Docker tutorial: Custom cloud environments for Jupyter notebooks

Anton Kovalsky

This is a step-by-step guide for 1) building and publishing a custom Docker image and 2) running a Jupyter Notebook on Terra using a Docker image modified to include additional packages.

1. Clone the Git repository with the base images

First you should download all of our base images by cloning the Terra GitHub repository (you can grab them all at once!).

1. Start by finding the green “Clone or download” button in the GitHub repo page and copying the URL

Screen_Shot_2019-12-03_at_11.45.39_PM.png

2. Open your terminal and put in the command “Git clone [link]” using the link you found in the previous step.

Upon executing this command, you’ll see something like this:

Screen_Shot_2019-12-03_at_11.37.26_PM.png

You should now have our entire collection of Docker base images on your local machine in a new directory called “terra-docker”. Inside this directory you should see a folder terra-jupyter-r. This is the image we will modify in this tutorial.

2. Modify a Docker file to make one that meets your needs  

The next step is to modify one of the base Docker files and “build an instance” of your desired Docker image (this involves just one command, but can take your computer some time to accomplish).

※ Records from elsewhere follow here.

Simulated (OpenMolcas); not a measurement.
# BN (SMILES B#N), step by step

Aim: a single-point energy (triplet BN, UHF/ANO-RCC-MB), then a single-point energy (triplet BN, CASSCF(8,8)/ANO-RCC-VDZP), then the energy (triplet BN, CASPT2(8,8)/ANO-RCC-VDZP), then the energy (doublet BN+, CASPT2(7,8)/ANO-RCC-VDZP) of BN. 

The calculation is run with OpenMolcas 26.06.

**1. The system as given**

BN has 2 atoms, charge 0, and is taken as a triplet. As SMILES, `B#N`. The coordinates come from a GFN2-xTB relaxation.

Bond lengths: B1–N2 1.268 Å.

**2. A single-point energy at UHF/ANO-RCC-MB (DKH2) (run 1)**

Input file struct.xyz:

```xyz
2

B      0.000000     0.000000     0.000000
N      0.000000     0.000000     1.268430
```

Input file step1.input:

Find the folder terra-jupyter-r (by typing in “terra-jupyter-r” in your Finder search bar, for example) and open the Docker file (conveniently called “Dockerfile”) in your favorite text editor:

Screen_Shot_2019-12-04_at_12.15.04_AM.png

If you scroll through this file, at the bottom you should see a list of R packages, mostly installed with BiocManager. This is where you will add our package.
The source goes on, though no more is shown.